Mozart – Le Nozze di Figaro / Metropolitan Opera, 1985 (3)

(Previous section here.)

Possibly it’s because I haven’t listened to this opera in a while and so the orchestral parts had a feeling of novelty as a result, but it seemed to me that the balance in this recording was tilted towards the orchestra. I really love the way the orchestra talks in this opera.

But before I get to that, I should note that one of the things (in addition to the ossia that will not be named) I always end up noticing about this opera is the quality of Susanna’s fake guitar-playing (if it happens) in Act II. Here, Susanna is back toward the rear of the stage, so you can’t really see what she’s doing. But the best guitar miming that I have ever seen is that of Christine Brandes at a New York City Opera performance of Figaro in I think 2003: I was sitting close enough to the stage to tell, and I will swear that she was fingering all the right chords.
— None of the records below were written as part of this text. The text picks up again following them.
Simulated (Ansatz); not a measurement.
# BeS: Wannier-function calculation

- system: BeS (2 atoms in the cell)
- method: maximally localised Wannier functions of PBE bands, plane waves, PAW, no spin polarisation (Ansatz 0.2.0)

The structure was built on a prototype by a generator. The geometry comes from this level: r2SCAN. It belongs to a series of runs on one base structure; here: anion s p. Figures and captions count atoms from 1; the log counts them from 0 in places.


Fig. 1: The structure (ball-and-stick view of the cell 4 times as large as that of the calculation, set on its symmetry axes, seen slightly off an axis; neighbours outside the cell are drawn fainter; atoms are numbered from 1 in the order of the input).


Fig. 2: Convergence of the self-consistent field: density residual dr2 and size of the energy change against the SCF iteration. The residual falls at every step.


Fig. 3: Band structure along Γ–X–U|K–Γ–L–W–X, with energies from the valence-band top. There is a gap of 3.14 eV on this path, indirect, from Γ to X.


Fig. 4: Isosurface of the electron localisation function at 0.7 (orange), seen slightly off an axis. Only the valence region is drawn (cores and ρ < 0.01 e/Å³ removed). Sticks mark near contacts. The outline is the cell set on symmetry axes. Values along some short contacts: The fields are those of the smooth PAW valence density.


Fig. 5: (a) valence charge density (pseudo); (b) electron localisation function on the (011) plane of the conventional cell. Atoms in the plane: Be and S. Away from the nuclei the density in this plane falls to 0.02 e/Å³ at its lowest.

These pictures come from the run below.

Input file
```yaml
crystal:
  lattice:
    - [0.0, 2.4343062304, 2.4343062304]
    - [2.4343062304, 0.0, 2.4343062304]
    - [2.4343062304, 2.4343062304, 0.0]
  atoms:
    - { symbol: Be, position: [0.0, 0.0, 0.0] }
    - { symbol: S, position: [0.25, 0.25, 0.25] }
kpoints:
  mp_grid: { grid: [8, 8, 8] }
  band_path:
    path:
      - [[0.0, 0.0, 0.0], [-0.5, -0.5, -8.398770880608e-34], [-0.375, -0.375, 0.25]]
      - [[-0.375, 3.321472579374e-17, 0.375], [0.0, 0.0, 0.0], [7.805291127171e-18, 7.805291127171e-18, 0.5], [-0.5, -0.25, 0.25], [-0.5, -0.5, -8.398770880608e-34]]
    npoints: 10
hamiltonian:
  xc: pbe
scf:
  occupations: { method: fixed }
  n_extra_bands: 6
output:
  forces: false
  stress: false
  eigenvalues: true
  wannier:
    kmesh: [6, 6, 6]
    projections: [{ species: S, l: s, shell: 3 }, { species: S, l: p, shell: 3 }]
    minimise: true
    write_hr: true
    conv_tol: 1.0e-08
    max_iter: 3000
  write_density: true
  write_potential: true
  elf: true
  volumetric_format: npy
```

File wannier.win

But anyway. Orchestral playing! I am an ex-violinist (twelve years of lessons . . .) and I love the sound of the violin, so violins are often what I end up hearing. I have “strings!” or “violins!” marked here and there all through my notes, and I think it would be tedious to go through and name each specific instance of fun, so I will say only that there are numerous instances of expressive string playing in this performance, and that you really feel the orchestral music interacting and commenting upon the vocal part. (The woodwinds get in on the action too, e.g in the overture and the opening scene.)

So. The overall impression that I get of this performance is that there is slightly more work and thought being put in to make this interesting, and give it a bit of edge, than the conventionality of the production might intially suggest. The grim interiors of the house, and Raimondi’s slightly angry Figaro – this production is conventional in some ways, but bland it is certainly not.

I was thinking the other day about if someone asked me to recommend a DVD of Figaro to someone who had never seen the opera, which one it would be. I think this one could be a contender, because the music sounds really good and the staging, despite all those scuffed-up pilasters, is not going to confuse or upset anyone. I’ve found that I have to listen to an opera quite a few times before I really begin to appreciate what is going on interpretively in any given performance – you kind of need a baseline, you know? And this is a performance that could be a very good baseline.